COLUMBUS, Ohio — After nearly 40 years in public education, Patrick Godwin spends his retirement days running a horse farm east of Sacramento, Calif., with his daughter.
His departure from the workaday world is likely to be long and relatively free of financial concerns, after he retired in July at age 59 with a pension paying $174,308 a year for the rest of his life.
Such guaranteed pensions for relatively youthful government retirees — paid in similar fashion to millions nationwide — are contributing to nationwide friction with the public-sector workers. They have access to attractive defined-benefit pensions and retiree health care coverage that most private-sector workers no longer do.
Experts say eligible retirement ages have fallen over the past two decades for many reasons, including contract agreements between states and government labor unions that lowered retirement ages in lieu of raising pay.
With Americans increasingly likely to live well into their 80s, critics question whether paying lifetime pensions to retirees from age 55 or 60 is financially sustainable.

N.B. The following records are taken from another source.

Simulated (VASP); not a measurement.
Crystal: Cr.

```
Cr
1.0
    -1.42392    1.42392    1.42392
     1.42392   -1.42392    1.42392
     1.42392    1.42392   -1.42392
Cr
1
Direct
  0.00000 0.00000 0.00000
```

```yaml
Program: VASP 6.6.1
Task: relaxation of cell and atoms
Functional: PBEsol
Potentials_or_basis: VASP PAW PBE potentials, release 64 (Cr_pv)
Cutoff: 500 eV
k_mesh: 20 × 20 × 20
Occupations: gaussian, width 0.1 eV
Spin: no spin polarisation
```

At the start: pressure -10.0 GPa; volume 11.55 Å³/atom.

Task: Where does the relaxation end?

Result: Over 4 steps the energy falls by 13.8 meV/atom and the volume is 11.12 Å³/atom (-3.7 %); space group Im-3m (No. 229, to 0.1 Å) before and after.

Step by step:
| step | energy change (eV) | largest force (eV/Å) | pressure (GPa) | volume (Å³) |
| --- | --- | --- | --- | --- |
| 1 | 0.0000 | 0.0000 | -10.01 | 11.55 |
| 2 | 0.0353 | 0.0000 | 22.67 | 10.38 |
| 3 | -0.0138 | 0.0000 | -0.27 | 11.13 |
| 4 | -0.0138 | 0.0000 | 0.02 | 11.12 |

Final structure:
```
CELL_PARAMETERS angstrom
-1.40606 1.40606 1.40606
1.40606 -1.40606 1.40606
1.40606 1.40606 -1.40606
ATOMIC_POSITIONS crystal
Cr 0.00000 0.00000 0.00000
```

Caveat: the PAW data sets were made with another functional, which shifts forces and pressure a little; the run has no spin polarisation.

An Associated Press survey this year found the 50 states have a combined $690 billion in unfunded pension liabilities and $418 billion in retiree health care obligations.
Police and firefighters often can retire starting even younger — around age 50 — because of the physically demanding nature of some of those jobs.
Yet with cities, counties and states struggling to pay pension bills, changes are afoot.
In November, San Francisco voters supported a local ballot initiative to hike minimum retirement ages for some city workers. Since that time, laws increasing retirement ages for government workers were signed in Rhode Island and Massachusetts in efforts to address underfunded pension systems.
Earlier in New Jersey, part of a legislative deal struck between Democrats and Republicans raised the normal retirement age from 62 to 65.
An initiative circulating for California’s 2012 state ballot seeks to increase the minimum retirement age to 65 for public employees and teachers, and to 58 for sworn public-safety officers.
Godwin said all the antagonism toward public retirees is misplaced. His pension payout follows 36 years as an English teacher and school administrator in California, with two years’ sick-leave credit added for never being absent.
He said lack of accountability on Wall Street and exorbitant corporate salaries are a more justified target of the public’s anger.
“Those things I think are a much larger problem than what a public employee is making as a pension,” he said.
Numbers
$690 billion How much the 50 states combined have in unfunded pension liabilities, according to an Associated Press survey
29% Percentage of people ages 65 to 69 who worked at least part time last year, up from 24 percent a decade ago
7% Percentage of people 75 and older who were employed in 2010, compared with less than 5 percent 15 years ago
Most public plans offer early retirement
Three-quarters of U.S. public retirement systems in 2008 offered some kind of early-retirement option paying partial benefits, according to a 2009 Wisconsin Legislative Council study. The minimum age for most of those programs was 55, but 15 percent allowed government workers to retire even earlier, the review found.